While, elsewhere, people invariably dwell on the period’s intense social conservatism, sexual repression and industrial filth, a San Franciscan might just as easily envision familiar pastel-colored duplexes and Oscar Wilde's band of irreverent aesthetes, flaunting their dandyism in proud protest.

Wilde returned SF’s affection, by the way. "I find the eastern states … too much of a reflex of English manners and customs … What I like best is the civilization which the people of the West have formed for themselves," he told the San Francisco Chronicle in 1882.

The Cult of Beauty: The Victorian Avant-Garde, now at the Legion of Honor, asserts a controversial claim to which our city, imbued with an unusually rose-tinted view of the period, should be uniquely receptive: that “Victorian avant-garde” is not an oxy-moron; that English artists, like their more celebrated Impressionist counterparts across the channel, took a radical stance of their own in the latter 19th century, crashing against the conservative tides of Victorian life at large. Call it aestheticism, and consider Wilde its poster boy.

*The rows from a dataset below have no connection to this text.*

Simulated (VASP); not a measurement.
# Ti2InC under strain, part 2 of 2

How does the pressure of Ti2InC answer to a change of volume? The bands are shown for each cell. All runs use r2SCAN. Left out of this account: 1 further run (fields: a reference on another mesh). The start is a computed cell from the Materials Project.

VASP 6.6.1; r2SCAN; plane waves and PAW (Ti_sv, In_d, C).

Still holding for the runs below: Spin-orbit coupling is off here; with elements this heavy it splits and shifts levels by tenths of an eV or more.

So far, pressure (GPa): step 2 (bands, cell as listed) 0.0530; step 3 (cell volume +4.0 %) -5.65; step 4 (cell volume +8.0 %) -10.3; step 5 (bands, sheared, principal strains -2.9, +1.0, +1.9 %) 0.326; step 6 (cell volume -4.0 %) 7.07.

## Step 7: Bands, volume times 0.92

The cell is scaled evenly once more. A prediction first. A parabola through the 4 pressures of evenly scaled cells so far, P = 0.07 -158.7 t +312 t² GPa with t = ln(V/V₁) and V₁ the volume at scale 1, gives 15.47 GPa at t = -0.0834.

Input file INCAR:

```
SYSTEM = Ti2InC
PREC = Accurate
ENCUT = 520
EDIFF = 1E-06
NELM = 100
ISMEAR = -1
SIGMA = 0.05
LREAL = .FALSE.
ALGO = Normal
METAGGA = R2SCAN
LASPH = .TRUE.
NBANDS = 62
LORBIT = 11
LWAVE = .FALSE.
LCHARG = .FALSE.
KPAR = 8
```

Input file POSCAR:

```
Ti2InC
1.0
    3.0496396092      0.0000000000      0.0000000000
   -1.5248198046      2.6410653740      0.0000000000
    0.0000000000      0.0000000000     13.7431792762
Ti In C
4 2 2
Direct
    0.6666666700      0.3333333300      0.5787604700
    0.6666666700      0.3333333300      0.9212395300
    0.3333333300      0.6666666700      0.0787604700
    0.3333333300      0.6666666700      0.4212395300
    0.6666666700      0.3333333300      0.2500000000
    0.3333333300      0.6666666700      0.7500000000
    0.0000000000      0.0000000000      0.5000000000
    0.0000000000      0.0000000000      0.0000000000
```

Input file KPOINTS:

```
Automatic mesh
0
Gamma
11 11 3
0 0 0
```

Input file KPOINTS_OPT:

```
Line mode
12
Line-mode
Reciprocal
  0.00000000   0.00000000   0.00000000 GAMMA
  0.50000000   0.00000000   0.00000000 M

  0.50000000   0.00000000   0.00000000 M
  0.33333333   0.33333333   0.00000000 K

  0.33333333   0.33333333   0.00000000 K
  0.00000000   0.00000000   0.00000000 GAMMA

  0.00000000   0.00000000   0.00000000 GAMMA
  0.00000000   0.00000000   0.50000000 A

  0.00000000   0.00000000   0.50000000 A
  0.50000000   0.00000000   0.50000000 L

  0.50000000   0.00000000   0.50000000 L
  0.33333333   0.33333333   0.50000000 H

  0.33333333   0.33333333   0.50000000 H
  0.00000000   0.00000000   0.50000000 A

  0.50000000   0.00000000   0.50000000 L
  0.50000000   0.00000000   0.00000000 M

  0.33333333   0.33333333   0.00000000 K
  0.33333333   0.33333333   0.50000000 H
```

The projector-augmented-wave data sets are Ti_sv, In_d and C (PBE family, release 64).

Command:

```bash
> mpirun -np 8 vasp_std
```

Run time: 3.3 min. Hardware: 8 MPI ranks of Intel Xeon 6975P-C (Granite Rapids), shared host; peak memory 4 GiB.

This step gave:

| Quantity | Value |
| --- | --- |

Edward William Godwin, Anglo-Japanese furniture designs, 1872–1883
pen, ink and watercolor on paper © V&A Images

The Victorian avant-garde's battle cry was "art for art's sake" - a subversive stance for the sanctimonious academy of the time. The paintings on display, by artists including Whistler, Rossetti and Tissot, are best described as objects of beauty. They defiantly possess no motives grander than that of asserting their own sumptuous physical presence and languid airs. Brush strokes remain visible and the once-requisite kernel of historical reference or clear narrative dissipates, ringing in the beginnings of modernism.

The Cult of Beauty just as thoroughly explores a corollary attitude, "beauty for beauty's sake," which came to guide the self-stylings of the Victorian middle class. A relatively new social group, the Victorian bourgeoisie and petit bourgeoisie hoped to define themselves through the adoption of such an attitude toward aesthetics, and consumed of home decor, product design and fashion accordingly. The soft, tertiary greens and intricate patterns of Victorian wallpaper adorn the galleries (for the full effect, make sure to check out the reproduction of Whistler’s famed Peacock Room), along with Japanese-inspired tea sets, carved armoires, pleated gowns and velvet knee-breeches.

Through its varied array of beautiful objects, The Cult of Beauty makes for a vivid and well-rounded glimpse at an era not so different from our own, in which people sought respite from the hurried, conservative and at times gritty nature of city life in aesthetic pursuit – a (perceived) antidote available to any member of the growing middle class. The encounter with such a cultural predecessor is as intriguing as it is unsettling; the pastel façade crumbles in more ways than one.

The Cult of Beauty: The Victorian Avant-Garde runs through June 17, 2012, at the Legion of Honor, 100 34th Avenue.